Ghazal 145, Verse 9x

{145,9x}

mu;habbat :tarz-e paivand-e nihaal-e dostii jaane
daviidan reshah saa;N muft-e rag-e ;xvaab-e zulai;xaa hai

1) love would know the style/manner of a joint/graft/bud of the plant of affection
2) to run/flow/leap like a fiber/nerve/vein is a gift/trifle/folly of the 'vein of sleep' of Zulaikha

Notes:

paivand : 'Junction, conjunction, addition; connection, relation; relationship; —joint, join, piece, patch; graft; bud'. (Platts p.302)

 

dostii : 'Amity, friendship; love, affection, attachment, intimacy; illicit love'. (Platts p.534)

 

daviidan : 'To run; to make haste to serve; to flow; to spring up, be carried high'. (Steingass p.547)

 

reshah : 'Fibre; filament; nerve; vein (of a leaf)'. (Platts p.612)

 

saan : 'Law, custom, rule, fashion; habit, disposition; form, figure, semblance; ... added to nouns it implies similitude, resemblance'. (Steingass p.644)

 

muft : 'Gratuitous; acquired without cost or labour; given away without return or benefit; gratuitously, gratis, without payment, for nothing; —in vain, unprofitably, uselessly; —s.m. What is useless or unprofitable'. (Platts 1052)

Asi:

Love knows the manner of the joining of the plant of friendship; that is, love is the kind of thing that knows the manner of the joining of the plant of friendship. For the 'dream of Zulaikha', to run and to flow like a fiber is entirely easy. That is, the effect of the vein of the 'dream of Zulaikha' reaches Yusuf. (238)

Zamin:

He says that only/emphatically love knows how to join the plant of friendship. Look-- the roots of the 'dream of Zulaikha', how they kept inwardly spreading! And finally her plant of love brought the fruit of union with Yusuf. (360)

Gyan Chand:

In solitude Zulaikha saw in a dream that during her life, finally the companionship of Hazrat Yusuf would be bestowed on her. The 'vein of sleep' is an idiom, but here that is not intended. If a graft from one tree is put into another, then a fiber/vein of one enters into the other. And both become a single life [jaan]. Love too knows how to place a graft of the plant of friendship. The vein of Zulaikha's dream, like a fiber/vein, runs with great ease and goes and unites with its object-- that is, the beloved. The meaning of muft is 'without any difficulty'.

== Gyan Chand, p. 367

FWP:

SETS == A,B; IDIOMS
DREAMS: {3,3}

For background see S. R. Faruqi's choices. For more on Ghalib's unpublished verses, see the discussion in {4,8x}. This verse is from a different, unpublished, formally identical ghazal, {358x}, and is included for comparison. On the presentation of verses from unpublished ghazals like this one along with formally identical divan ghazals, see {145,5x}.

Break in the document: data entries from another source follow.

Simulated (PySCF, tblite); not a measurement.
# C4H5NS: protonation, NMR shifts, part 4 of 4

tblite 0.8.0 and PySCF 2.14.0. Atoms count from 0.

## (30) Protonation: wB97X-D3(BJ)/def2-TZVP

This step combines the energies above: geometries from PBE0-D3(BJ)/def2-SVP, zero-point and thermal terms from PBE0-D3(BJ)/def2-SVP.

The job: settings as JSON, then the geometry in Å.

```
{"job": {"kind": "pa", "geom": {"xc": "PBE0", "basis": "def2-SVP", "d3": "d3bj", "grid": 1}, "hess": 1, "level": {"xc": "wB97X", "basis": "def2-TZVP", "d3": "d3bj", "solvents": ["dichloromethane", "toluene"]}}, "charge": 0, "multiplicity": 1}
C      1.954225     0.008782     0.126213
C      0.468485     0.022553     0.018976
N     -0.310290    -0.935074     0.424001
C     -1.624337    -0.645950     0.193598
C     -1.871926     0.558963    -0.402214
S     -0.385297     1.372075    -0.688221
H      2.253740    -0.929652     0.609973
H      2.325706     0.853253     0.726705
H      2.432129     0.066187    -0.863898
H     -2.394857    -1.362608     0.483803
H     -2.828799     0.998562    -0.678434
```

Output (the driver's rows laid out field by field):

Thanks to the excellent scholarship of C. M. Naim, Sean Pue, and Hajnalka Kovacs of the Urdulist (June 2009), it's been established that the 'vein of sleep' [rag-e ;xvaab] is a well-attested Persian expression referring to a vein in the body that will, if pressed, put the person to sleep-- or, by metaphorical extension, will cause the person to surrender and become helpless and submissive.

This is an 'A,B' verse, in which the two lines are semantically quite independent and it's up to us to figure out how they're connected. The first line offers what appears to be a general truth, though slightly attenuated by the subjunctive: that love 'would know' how to understand, and/or how to make, a 'graft' onto the 'plant of affection'. We're expecting the second line to give us a more specific illustration of this process.

And indeed we get such an illustration-- but is it a positive one (in which love manifestly does know), or a negative one (in which true love 'would know', but some kind of flawed love wouldn't know)? The case of Zulaikha is presented in such a way that the evidence is cleverly ambiguous and can be read either direction.

Zulaikha's love for Yusuf, according to the story tradition that culminates in Jami's famous account-- for a detailed discussion of this see {194,5}-- begins with a series of three prophetic dreams. These dreams lead her to marry the 'wrong' man, then to buy the slave who is the 'right' man; then she persecutes the slave for 'wrong' (erotic) reasons, and has him sent to prison (which is morally 'wrong', but also divinely 'right'). She then waits, humbly and passively, in a state of outer 'wrongness' and inner 'rightness': full of increasingly mystical love and suffering, she loses her health and even goes blind, and is widowed. When Yusuf is released from prison, he returns her now-pure love, and prays for her recovery; his prayer is granted, and they are married. Thus Jami's famous version of her story offers vivid examples of both headstrong, selfish, 'wrong' love, and mystical, sacrificial, 'right' love.

So if we want to consider the second line as offering a favorable example of the insightful power of (true? right?) love, then we read it as saying that a 'free gift', or even a 'trifle' (suggesting that much more significant gifts might also be available), given by the dream-linked surrender or submissiveness of Zulaikha is the power to move and flow like a fibrous stem, to 'run', to 'leap up' like a vine, and to 'graft' her affections into those of Yusuf.

And if we want to consider the second line as a counterexample, we can read it as saying that 'to run/flow/leap like a fiber/nerve/vein' [daviidan reshah saa;N] is foolishly aggressive, arrogant, inappropriate behavior; it's not the slow, quiet 'graft'-making that (true, proper) love would know how to do. Rather, it's a 'useless, unprofitable' effect of Zulaikha's initial headstrong rush to seduce Yusuf, and thus to claim the dream-created erotic passion to which she has long ago surrendered her life. For another verse about reshah-davaanii , see {184,3}.

It's a somewhat awkward-feeling verse, because the imagery is so abstract: it's hard to be sure of exactly what all the various elements of each line mean, and thus even harder to connect them in compelling and coherent ways. Maybe that's why Ghalib decided not to include it in his published divan.

For other, similarly abstract, uses of the 'dream of Zulaikha', compare {145,14 x} and of course {194,5}.